Example 1 — The notes are automatically called on the second Review Date.

Date Closing Price of the Least Performing
Reference Stock
 
First Review Date $105.00 Notes are NOT automatically called
Second Review Date $105.00 Notes are automatically called
  Total Payment $1,060.00 (6.00% return)

Because the earliest an Automatic Call can occur is on the second Review Date, the notes are not automatically called on the first Review Date, even though the closing price of each Reference Stock is greater than or equal to its Stock Strike Price.

Because the closing price of each Reference Stock on the second Review Date is greater than or equal to its Stock Strike Price, the notes will be automatically called for a cash payment, for each $1,000 principal amount note, of $1,060.00 (or $1,000 plus the Interest Payment applicable to the corresponding Interest Payment Date), payable on the applicable Call Settlement Date. No further payments will be made on the notes.

 

Example 2 — Notes have NOT been automatically called and the Final Stock Price of the Least Performing Reference Stock is greater than or equal to its Trigger Value.

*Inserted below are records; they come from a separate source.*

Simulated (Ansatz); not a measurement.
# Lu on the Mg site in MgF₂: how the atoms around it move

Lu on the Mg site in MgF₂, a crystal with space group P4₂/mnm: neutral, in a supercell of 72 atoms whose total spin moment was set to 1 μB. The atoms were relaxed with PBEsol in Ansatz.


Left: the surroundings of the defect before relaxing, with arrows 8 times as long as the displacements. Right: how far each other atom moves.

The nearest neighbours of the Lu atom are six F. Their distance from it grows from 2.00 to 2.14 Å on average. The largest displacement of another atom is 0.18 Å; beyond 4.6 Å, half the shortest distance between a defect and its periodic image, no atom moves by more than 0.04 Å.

Date Closing Price of the Least Performing
Reference Stock
 
First Review Date $95.00 Notes NOT automatically called
Second Review Date $90.00 Notes NOT automatically called
Third Review Date $50.00 Notes NOT automatically called
Final Review Date $80.00 Final Stock Price of the Least Performing Reference Stock is greater than or equal to its Trigger Value
  Total Payment $1,120.00 (12.00% return)

Because the notes have not been automatically called and the Final Stock Price of the Least Performing Reference Stock is greater than or equal to its Trigger Value, the payment at maturity, for each $1,000 principal amount note, will be $1,030.00 (or $1,000 plus the Interest Payment applicable to the Maturity Date). When added to the Interest Payments received with respect to the prior Interest Payment Dates, the total amount paid, for each $1,000 principal amount note, is $1,120.00.

  
JPMorgan Structured Investments —PS-2
Auto Callable Yield Notes Linked to the Common Stock of Rockwell Automation, Inc., the Common Stock of Mettler-Toledo International Inc. and the Common Stock of General Mills, Inc.

 

Example 3 — Notes have NOT been automatically called and the Final Stock Price of the Least Performing Reference Stock is less than its Trigger Value.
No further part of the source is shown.